But a review of the path blazed by Christians in both the colonial era and the nation's early life is not so tidy. Christianity, as we know, arrived in the New World with Christopher Columbus, who crucified natives who failed to produce enough gold in rows of thirteen -- one for Jesus and each of the disciples. The Spanish conquistadors also introduced the "Requerimiento," which demanded conversion to Christianity and threatened slavery and death to those who did not. (The Indian converts were enslaved and killed anyway.)

Here are a few more of the highlights of the path blazed by Christians that take a bit of the luster off the myth of America as a "Christian nation." Most of them probably weren't in your textbook.

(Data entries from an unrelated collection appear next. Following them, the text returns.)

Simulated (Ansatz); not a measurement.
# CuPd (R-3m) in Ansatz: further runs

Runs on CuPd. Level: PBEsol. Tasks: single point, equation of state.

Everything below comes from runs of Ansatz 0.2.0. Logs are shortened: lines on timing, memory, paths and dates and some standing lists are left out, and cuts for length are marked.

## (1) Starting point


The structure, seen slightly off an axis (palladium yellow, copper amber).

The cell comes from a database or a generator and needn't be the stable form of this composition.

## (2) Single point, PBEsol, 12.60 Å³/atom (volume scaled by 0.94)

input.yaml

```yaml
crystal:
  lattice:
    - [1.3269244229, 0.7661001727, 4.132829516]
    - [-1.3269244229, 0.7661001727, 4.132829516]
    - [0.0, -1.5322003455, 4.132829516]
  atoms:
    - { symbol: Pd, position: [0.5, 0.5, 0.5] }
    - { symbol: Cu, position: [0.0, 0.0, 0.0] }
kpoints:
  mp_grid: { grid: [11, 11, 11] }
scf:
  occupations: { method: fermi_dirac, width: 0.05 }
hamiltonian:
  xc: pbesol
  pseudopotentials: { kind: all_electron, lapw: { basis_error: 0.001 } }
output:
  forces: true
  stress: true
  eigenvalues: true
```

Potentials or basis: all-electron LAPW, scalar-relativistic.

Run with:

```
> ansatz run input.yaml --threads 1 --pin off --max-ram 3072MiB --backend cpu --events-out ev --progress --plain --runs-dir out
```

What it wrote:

-Fort Caroline Massacre (1565): The first real contact between Europeans in what would become America took place in Florida, near modern Jacksonville, where hundreds of French Huguenots, the real first "Pilgrims," were massacred by the Spanish who founded St. Augustine for this purpose. The Spanish Admiral who led this search and destroy mission hung some of the survivors with a sign above them reading, "I do this not as to Frenchmen but as to Lutherans," by which he meant "Protestants" or actually "heretics." (This story is told in America's Hidden History.)

-Mayflower Compact (November 1620): Usually cited as the kickoff point for the "Christian nation," the Mayflower Compact did indeed recognize the religious underpinnings of the new colony. It also recognized the sovereignty of the King.

And by the way: Sorry, "Goodie" Palin. You don't get a vote.

-The Mystic Massacre: During the Pequot War of 1637, hundreds of women, children, and mostly old men were killed or burned to death in a Puritan attack on a Pequot Indian village. Governor William Bradford would later write that "horrible was the stincke and [scent] thereof, but the victory seemed a sweet sacrifice, and they gave prayers thereof to God, who had wrought so wonderfully for them...."

-The Boston Martyrs: On October 27, 1659, two Quakers, Marmaduke Stephenson and William Robinson, were executed in Boston, the Puritans' "shining city upon a hill," under a 1658 law banning the Society of Friends as a "cursed sect." In June 1660, Mary Dyer was executed and a fourth "Friend" was hung in 1661.

Religious dissenters Roger Williams and Anne Hutchinson had also been banished from the Bay Colony for their opposition to the Puritan "theocracy."

And Catholic priests were banned in Boston, where for many years November 5 (Guy Fawke's Day in England) was celebrated as "Pope Day" on which rowdy, brawling, and usually drunken mobs wheeled an effigy of the Pope around Boston and ended the day by setting the carts and effigies on fire.

-Baptists arrested in Virginia: Between 1768 and 1778, Baptists were persecuted and arrested in Virginia, where the Anglican Church was the official church supported by public funds. (In New England, the Congregational Church enjoyed that support.)

The sight of Baptist preachers being arrested troubled a young James Madison who would later spearhead passage in 1786 of the landmark Virginia Statute of Religious Freedom, written by Thomas Jefferson in 1779. (The law is one of only three accomplishments Jefferson instructed to be put in his epitaph.)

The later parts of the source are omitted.